BusinessEurope: The EU and China - Addressing the systemic challenge


The European business community has long been part of China's success story. We have encouraged China’s market-oriented reform path, invested in China and championed closer economic engagement with China for years. The EU and China officially established diplomatic relations in 1975, and signed their first trade agreement during the same year that China began its policy of 'reform and opening-up' in 1978. Business engagement followed swiftly since then. Today, the EU is China's most important trading partner, while China is the EU's second most important trading partner. Total bilateral trade flows in goods grew to EUR 604.7 billion in 2018, while total trade in services amounted to almost EUR 80 billion in 2017. And there is still plenty of untapped economic potential for both sides.


The Chinese and European economies have benefitted tremendously from China's accession to the WTO in 2001. This showcases that rules-based multilateral trade is the best enabler for economic development. The WTO was created as a body governing multilateral rules-based trade that would evolve in parallel to the needs of the modern economy. The lack of WTO reform in recent years, however, coupled with emerging signs of a slowdown or reversal in market-oriented reforms in China has led to level-playing field issues the impact of which has grown as China's share of global economy increased.


This is why the European business community now advocates for a stronger and fairer economic relationship between the EU and China. In this paper we outline the potential that closer economic engagement would bring but we also acknowledge and explain the obstacles that undermine this potential. The consolidation of China's state-led economy presents systemic challenges that lead to market distortions within China, the EU and on third markets. This undermines the level playing field between European and Chinese businesses. A fairer economic relationship is therefore urgently needed and would best be achieved if China created a true level playing field between domestic and foreign firms and addressed the systemic issues that lead to market distortions.

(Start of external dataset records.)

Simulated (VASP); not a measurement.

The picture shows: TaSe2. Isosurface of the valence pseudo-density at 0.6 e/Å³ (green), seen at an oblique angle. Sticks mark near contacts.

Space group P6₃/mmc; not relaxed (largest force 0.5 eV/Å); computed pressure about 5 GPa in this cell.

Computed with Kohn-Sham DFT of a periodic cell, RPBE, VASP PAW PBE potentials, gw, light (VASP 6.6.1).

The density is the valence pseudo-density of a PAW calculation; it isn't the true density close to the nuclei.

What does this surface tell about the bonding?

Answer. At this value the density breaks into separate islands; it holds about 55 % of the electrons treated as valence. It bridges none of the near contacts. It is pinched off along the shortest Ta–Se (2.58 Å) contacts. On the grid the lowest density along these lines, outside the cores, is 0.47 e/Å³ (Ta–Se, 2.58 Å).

Recent developments, however, have generated a renewed sense of urgency among the European business community that these issues cannot remain unaddressed in anticipation of hopeful improvements. With the objective of a stronger and fairer relationship in mind, the EU should continue to engage China, whilst simultaneously taking its own measures to address these challenges.


Our ultimate goals are for the EU to secure a level playing field between the EU and China, mitigate the impact of China's government-induced market distortions, reinforce the EU’s own competitiveness, and ensure fair competition and cooperation on third markets.